Dive Brief:
- Wal-Mart sees Great Value and its other private label brands as opportunities for future success as national brands extend their reach through e-tailers like Amazon, according to Supermarket News.
- The retailer plans to leverage its private label lines to bolster store loyalty, and seeks to improve its sourcing and quality to boost profit margins. This strategy may be key to competing with incoming Lidl stores, Wal-Mart president and CEPO Doug McMillon told Supermarket News. These stores, coming to the U.S. later this year, offer deep discounts and an array of premium private label offerings.
- Wal-Mart is also refining its click-and-collect grocery operations, which have expanded to 600 store locations, in an effort to make them more efficient at the store level.
Dive Insight:
Store brand sales reached an all-time high of $118.4 billion last year, registering a record 17.7% of the total market, according to the Private Label Manufacturers Association’s 2016 Private Label Yearbook.

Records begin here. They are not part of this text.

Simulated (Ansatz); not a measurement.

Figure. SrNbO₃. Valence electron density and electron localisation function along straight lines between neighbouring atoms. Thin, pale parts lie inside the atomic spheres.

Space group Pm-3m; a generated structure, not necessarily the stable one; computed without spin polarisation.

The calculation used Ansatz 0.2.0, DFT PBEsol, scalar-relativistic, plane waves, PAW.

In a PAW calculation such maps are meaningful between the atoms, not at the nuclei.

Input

Wal-Mart is just one of many retailers looking to differentiate themselves from competitors as a way to develop customer loyalty. Numerous analysts agree that demographics and market share play a role in consumer trust, but that the quality and variety of private label brands are also a driving factor.
By putting an emphasis on its private label brands, Wal-Mart is showing its customers that it is moving beyond simply offering deep discount generics, and will instead roll out cost-competitive products that can also beat out the quality of national brands.
This top-notch quality, combined with the added convenience of click-and-collect, can help the retailer expand its consumer base and encourage long-time shoppers to keep coming back — a two-pronged approach that could help stave off encroaching retailers like Lidl.